The denoise dictates how much creative freedom you want to give the SDXL model and can take any value between 0 and 1. We usually suggest staying between 0.3 and 0.6 for better results.

This workflow works on GPUs with 6GB of VRAM or higher. If you don’t have the right hardware or you want to skip the installation process, you can start using the clarity version of this workflow right away inside the ViewComfy playground.

You can also upload your own upscaler workflow to ViewComfy cloud and access it via a ViewComfy app, an API or the ComfyUI interface.

Here is the result preview if you run everything succefully.

with prompt:

(Satellite image view) of a maximalism bio-cyberpunk city center inside a Micro bio city in pattern of slime mold structures, plan drawing

2.ComfyUI Basic Outpainting Workflow and Tutorial

Edited from: https://comfyui-wiki.com/en/tutorial/basic/how-to-outpaint-an-image-in-comfyui

Outpainting refers to the continuation of content in the edge area of the original image, thereby extending the size of the image. This technique allows us to:

Expand the field of view of the image

Supplement the missing parts of the picture

Adjust the aspect ratio of the image

The principle of outpainting is based on the Stable Diffusion’s inpainting technology, which adds a blank area in the edge area of the image, and then uses the inpainting model to fill the blank area, thereby extending the image.

👇：Download the workflow from bellow link:

basic-outpainting-workflow-s.json

10.2KB

(Backup Link)

Open the above link then right click in the page then click save as..

ComfyUI Outpainting Tutorial Related File Download

ComfyUI Workflow Files

Download Basic Outpainting Workflow

After downloading, drag the workflow file into ComfyUI to use

Stable Diffusion Model Files

This workflow requires the use of special inpainting, you can also use other version of inpainting models:

Model Name	Use	Repository Address	Download Address
`sd-v1-5-inpainting.ckpt`	Outpainting	Repository Address	Download Address
`sd-xl-inpainting.safetensors`	Outpainting	Repository Address	Download Address

After downloading, please place these two model files in the following directory:

Path-to-your-ComfyUI/models/checkpoints

If you want to learn more: How to Install Checkpoints Model If you want to find and use other models: Stable Diffusion Model Resources

ComfyUI Basic Outpainting Workflow Usage

Since the model installation location may be different, find the Load Checkpoint in the workflow, and then select the model file you downloaded from the model drop-down menu.

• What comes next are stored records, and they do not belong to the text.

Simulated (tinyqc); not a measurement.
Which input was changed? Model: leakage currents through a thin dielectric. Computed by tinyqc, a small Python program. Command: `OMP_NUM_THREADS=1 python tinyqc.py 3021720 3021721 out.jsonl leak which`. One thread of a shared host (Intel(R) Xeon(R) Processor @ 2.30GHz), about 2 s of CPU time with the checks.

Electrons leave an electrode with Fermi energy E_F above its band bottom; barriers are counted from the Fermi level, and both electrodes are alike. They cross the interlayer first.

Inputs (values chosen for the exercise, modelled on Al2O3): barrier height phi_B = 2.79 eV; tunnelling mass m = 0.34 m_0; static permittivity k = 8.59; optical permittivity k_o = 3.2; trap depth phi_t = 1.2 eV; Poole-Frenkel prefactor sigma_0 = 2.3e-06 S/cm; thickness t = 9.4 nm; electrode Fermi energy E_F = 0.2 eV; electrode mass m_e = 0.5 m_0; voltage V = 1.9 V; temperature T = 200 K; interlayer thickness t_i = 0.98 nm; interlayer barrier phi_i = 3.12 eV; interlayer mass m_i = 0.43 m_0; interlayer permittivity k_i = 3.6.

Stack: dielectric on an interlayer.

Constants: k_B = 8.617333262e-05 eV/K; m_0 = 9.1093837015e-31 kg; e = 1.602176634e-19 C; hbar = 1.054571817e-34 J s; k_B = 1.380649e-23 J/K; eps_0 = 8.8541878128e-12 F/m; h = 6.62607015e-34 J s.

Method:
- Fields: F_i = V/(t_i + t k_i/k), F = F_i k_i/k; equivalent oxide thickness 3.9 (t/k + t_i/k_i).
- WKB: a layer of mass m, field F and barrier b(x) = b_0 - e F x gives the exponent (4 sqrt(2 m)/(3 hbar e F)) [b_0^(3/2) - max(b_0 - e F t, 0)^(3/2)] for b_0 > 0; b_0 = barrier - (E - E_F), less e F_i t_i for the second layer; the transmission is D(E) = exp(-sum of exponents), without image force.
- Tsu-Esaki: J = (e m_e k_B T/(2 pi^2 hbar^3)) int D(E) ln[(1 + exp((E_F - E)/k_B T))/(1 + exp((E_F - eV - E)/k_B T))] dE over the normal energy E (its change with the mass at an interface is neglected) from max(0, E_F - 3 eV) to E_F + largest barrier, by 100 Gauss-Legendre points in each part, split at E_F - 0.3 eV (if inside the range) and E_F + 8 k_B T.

Select v1-5-pruned-emaonly.safetensors for the first node

Select sd-v1-5-inpainting.ckpt for the second node

Because the second node is a model specifically used for outpainting, the effect of using the model for inpainting will be better, you can test different settings by yourself.

ComfyUI Basic Outpainting Workflow Simple Explanation

This workflow is divided into three main parts:

1.Select the input image for outpainting

Set the input image

2. Text input Part

Set positive and negative prompts through CLIPTextEncode

Generate the initial image using KSampler

3. Create Latent Image for Outpainting

Use the ImagePadForOutpaint node to add a blank area around the original image

The parameters of the node determine in which direction the image will be extended

At the same time, a corresponding mask will be generated for the subsequent outpainting

4. Outpainting Generation

Use a dedicated inpainting model for outpainting

Keep the same prompts as the original image to ensure a consistent style

Generate the extended area using KSampler

Instructions for Use

Adjust the extension area:

Set the extension pixel values in the four directions in the ImagePadForOutpaint node

The number represents the number of pixels to be extended in that direction

Prompt setting:

The positive prompt describes the scene and style you want

The negative prompt helps to avoid unwanted elements

Model selection:

Use a regular SD model in the first stage

It is recommended to use a dedicated inpainting model for the outpainting stage

Notes on ComfyUI Basic Outpainting Workflow

When outpainting, try to maintain the coherence of the prompts, so that the extended area and the original image can be better integrated

If the outpainting effect is not ideal, you can:

Adjust the sampling steps and CFG Scale

Try different samplers

Fine-tune the prompts

Recommended outpainting models:

sd-v1-5-inpainting.ckpt

Other dedicated inpainting models

Structure of ComfyUI Basic Outpainting Workflow

The workflow mainly includes the following nodes:

CheckpointLoaderSimple: Load the model

CLIPTextEncode: Process the prompts

EmptyLatentImage: Create the canvas

KSampler: Image generation

ImagePadForOutpaint: Create the outpainting area

VAEEncode/VAEDecode: Encode and decode the image

3.Inpainting With ComfyUI — Basic Workflow & With ControlNet

Edited from Prompting Pixels

Inpainting with ComfyUI isn’t as straightforward as other applications. However, there are a few ways you can approach this problem. In this guide, I’ll be covering a basic inpainting workflow and one that relies on ControlNet.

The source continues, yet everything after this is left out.